Ralph enjoyed learning about everything. He loved poetry and learning poetry. He frequently took poems to memorize. We would discuss them ... I wanted the children to be impacted by the beauty and meaning of the poetry, and not view poems as just words to learn to recite mindlessly. Ralph particularly liked Kipling's "If". The poem takes one through a list of events that if experienced successfully will lead to the conclusion, "You'll be a man, my son!". Ralph liked all the parts of the poem, and I got the feeling then, that he had set his mind on finding out what all those "if's" were about.

Time passed, and one terrible day in 1966, I saw on the television news that Marine Private First Class James Ralph Pace had become Shelby County's twenty-third casualty of the Vietnam War. And oh, I cried. It just couldn't be true, but it was. I went to Whitehaven and visited Ralph's family. His mother told me that the poems had great meaning for him, and that some were found in his belongings that were sent home. Even now in 2004, I cannot speak of him without emotion.

Recently I came upon a box of mementos from my early teaching years, and there was a school picture of a smiling Ralph. Beside that sixth grade picture was a clipping and picture of the same smiling Ralph in his Marine uniform. It was the picture that had been printed in the paper to announce to the world that on one sad day on the other side of the world, a fine eighteen year old had left childhood behind. I know he had passed all the tests, and that he had become a man, as Kipling's poem promised. I only wish he could have someday become an OLD man.

I have found Ralph's name each of the three times I have visited the Vietnam Memorial Wall in Washington. I can't quite reach it, but I can see it. It means so much to have a memorial. And, it means I have to cry again.

From his sixth grade teacher,
Martha Carole White Jones
109 Catalina Cove, Clinton, MS 39056
mwhitejones@comcast.net


 
27 Feb 2007

Ralph, me and my friends still remember you warmly. You died with honor. We were stunned when we learned about your death. We are proud of you and your family. We will always remember you and hold you in highest esteem. Thank you, Ralph.

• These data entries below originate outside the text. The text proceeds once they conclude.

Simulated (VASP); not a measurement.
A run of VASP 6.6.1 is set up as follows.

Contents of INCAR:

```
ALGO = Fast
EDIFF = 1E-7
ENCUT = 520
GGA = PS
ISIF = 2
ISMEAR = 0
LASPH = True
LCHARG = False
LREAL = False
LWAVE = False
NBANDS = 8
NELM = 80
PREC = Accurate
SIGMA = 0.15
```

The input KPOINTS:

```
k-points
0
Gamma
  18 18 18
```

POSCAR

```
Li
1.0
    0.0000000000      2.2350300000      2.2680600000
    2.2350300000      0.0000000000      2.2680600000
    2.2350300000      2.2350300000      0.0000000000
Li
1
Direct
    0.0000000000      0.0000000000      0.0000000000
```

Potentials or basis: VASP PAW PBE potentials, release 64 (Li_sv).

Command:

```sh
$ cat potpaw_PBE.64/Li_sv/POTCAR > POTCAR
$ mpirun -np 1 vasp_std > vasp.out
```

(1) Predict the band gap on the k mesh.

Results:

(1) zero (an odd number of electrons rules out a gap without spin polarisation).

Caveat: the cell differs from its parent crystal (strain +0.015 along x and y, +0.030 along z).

From a high school classmate,
Bayard John Donahoo
bdonahoo@hotmail.com


 

A Note from The Virtual Wall

During Operation TEXAS, elements of the 1st and 2nd Battalions, 4th Marines engaged in a bitter fight at Phoung Dinh, about 14 kilometers southwest of Binh Son, Quang Ngai Province, on 21-22 March 1966. Twelve Marines and one sailor were killed in the action:
  • D Company, 1/4:
    • HM2 Martin L. Gillespie, East Boston, MA (Navy Cross)
    • Pfc Roger L. Henderson, Portland, OR
    • Pfc Jerry D. Lee, Grand Prairie, TX
    • Pfc Terry L. Quinn, Huntington Beach, CA

  • H&S Company, 1/4:
    • Pfc James R. Pace, Memphis, TN

  • E Company, 2/4:
    • GySgt Billy Howard, Hialeah, FL (Navy Cross)
    • SSgt Lester G. Michels, New Milford, NJ
    • Sgt Raymond W. Wilson, Jacksonville, FL
    • LCpl John M. Bowers, Silver Spring, MD
    • LCpl Isiah Foster, Tampa, FL
    • Pfc Manuel Herrera, Pueblo, CO (Silver Star)
    • Pfc Fred Y. Wright, Muncie, IN

  • F Company, 2/4:
    • Cpl Daniel Tienda, Austin, TX

IF

If you can keep your head when all about you
Are losing theirs and blaming it on you,
If you can trust yourself when all men doubt you
But make allowance for their doubting too,
If you can wait and not be tired by waiting,
Or being lied about, don't deal in lies,
Or being hated, don't give way to hating,
And yet don't look too good, nor talk too wise:

If you can dream - and not make dreams your master,
If you can think - and not make thoughts your aim;
If you can meet with Triumph and Disaster
And treat those two impostors just the same;
If you can bear to hear the truth you've spoken
Twisted by knaves to make a trap for fools,
Or watch the things you gave your life to, broken,
And stoop and build 'em up with worn-out tools:

If you can make one heap of all your winnings
And risk it all on one turn of pitch-and-toss,
And lose, and start again at your beginnings
And never breath a word about your loss;
If you can force your heart and nerve and sinew
To serve your turn long after they are gone,
And so hold on when there is nothing in you
Except the Will which says to them: "Hold on!"

If you can talk with crowds and keep your virtue,
Or walk with kings - nor lose the common touch,
If neither foes nor loving friends can hurt you;
If all men count with you, but none too much,
If you can fill the unforgiving minute
With sixty seconds' worth of distance run,
Yours is the Earth and everything that's in it,
And - which is more - you'll be a Man, my son!